And so far in 2023, there have been nearly 10,000 gun-related deaths, excluding suicides, according to the Gun Violence Archive, a nonprofit that tracks shootings in the US.

Search for safety

After arriving in the US, Ahmad Yar initially settled in northern Philadelphia, Pennsylvania. But he told Amini that he had been confronted by gunmen demanding money there.

Amini convinced him to move to Virginia, which he thought would be safer.

He recalled Ahmad Yar as a man driven to help others, working long hours to support both his family in the US as well as his siblings and parents still in Afghanistan.

Nasrat Ahmad Yar poses for a picture at the US Capitol [Courtesy of Rahim Amini]

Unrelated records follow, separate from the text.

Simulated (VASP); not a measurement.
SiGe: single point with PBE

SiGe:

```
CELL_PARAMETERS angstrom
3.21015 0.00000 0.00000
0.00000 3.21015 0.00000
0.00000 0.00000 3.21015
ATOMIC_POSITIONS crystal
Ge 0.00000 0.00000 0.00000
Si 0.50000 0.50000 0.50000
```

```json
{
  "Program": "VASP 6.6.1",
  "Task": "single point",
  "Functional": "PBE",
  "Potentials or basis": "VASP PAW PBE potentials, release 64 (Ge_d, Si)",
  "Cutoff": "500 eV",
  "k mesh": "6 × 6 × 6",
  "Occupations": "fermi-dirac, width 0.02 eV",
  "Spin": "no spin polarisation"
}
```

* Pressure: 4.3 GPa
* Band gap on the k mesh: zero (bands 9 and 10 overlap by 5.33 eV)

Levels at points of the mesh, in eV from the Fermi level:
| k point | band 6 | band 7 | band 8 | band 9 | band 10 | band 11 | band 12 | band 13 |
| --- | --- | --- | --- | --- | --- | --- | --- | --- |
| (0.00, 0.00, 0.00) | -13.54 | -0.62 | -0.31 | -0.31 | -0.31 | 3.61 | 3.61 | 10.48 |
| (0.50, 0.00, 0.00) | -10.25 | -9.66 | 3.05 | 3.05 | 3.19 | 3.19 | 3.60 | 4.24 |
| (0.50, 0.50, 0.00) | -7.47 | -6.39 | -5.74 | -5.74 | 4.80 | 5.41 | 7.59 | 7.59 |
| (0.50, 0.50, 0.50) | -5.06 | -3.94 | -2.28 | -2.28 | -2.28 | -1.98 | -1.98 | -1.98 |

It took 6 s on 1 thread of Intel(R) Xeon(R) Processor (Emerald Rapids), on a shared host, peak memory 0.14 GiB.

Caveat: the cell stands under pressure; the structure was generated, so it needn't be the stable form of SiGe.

The arithmetic of hours worked and money earned was hard for Ahmad Yar to resist, given his family’s need, Amini said.

“I’m not working 12 hours. I’m working 20 hours,” he remembered his friend saying. “In eight hours, I can make an extra $100 to $150 for the family in Afghanistan. I can feed them for a month.”

For its part, a spokesperson for Lyft said in a statement: “Our hearts are with Mr Nasrat’s loved ones as they confront this unspeakable tragedy. We have reached out to his family to offer our support and are in contact with law enforcement to assist with their investigation.”

Meanwhile, the Metropolitan Police Department in Washington, DC, released surveillance footage of four suspects seen fleeing the area after Ahmad Yar’s killing.

On Thursday, they said the investigation was ongoing, with an award of $25,000 offered for information leading to an arrest and conviction.

Amini remembered his friend as someone with a “totally different character” than other people.

“He was always trying to make the community very happy. He was so generous,” he said.

He hopes that generosity comes back around for Ahmad Yar’s family.

“Now it’s time to make his family happy,” he said. “Because there is no one to pay the rent, to buy clothes, groceries. They need the attention.”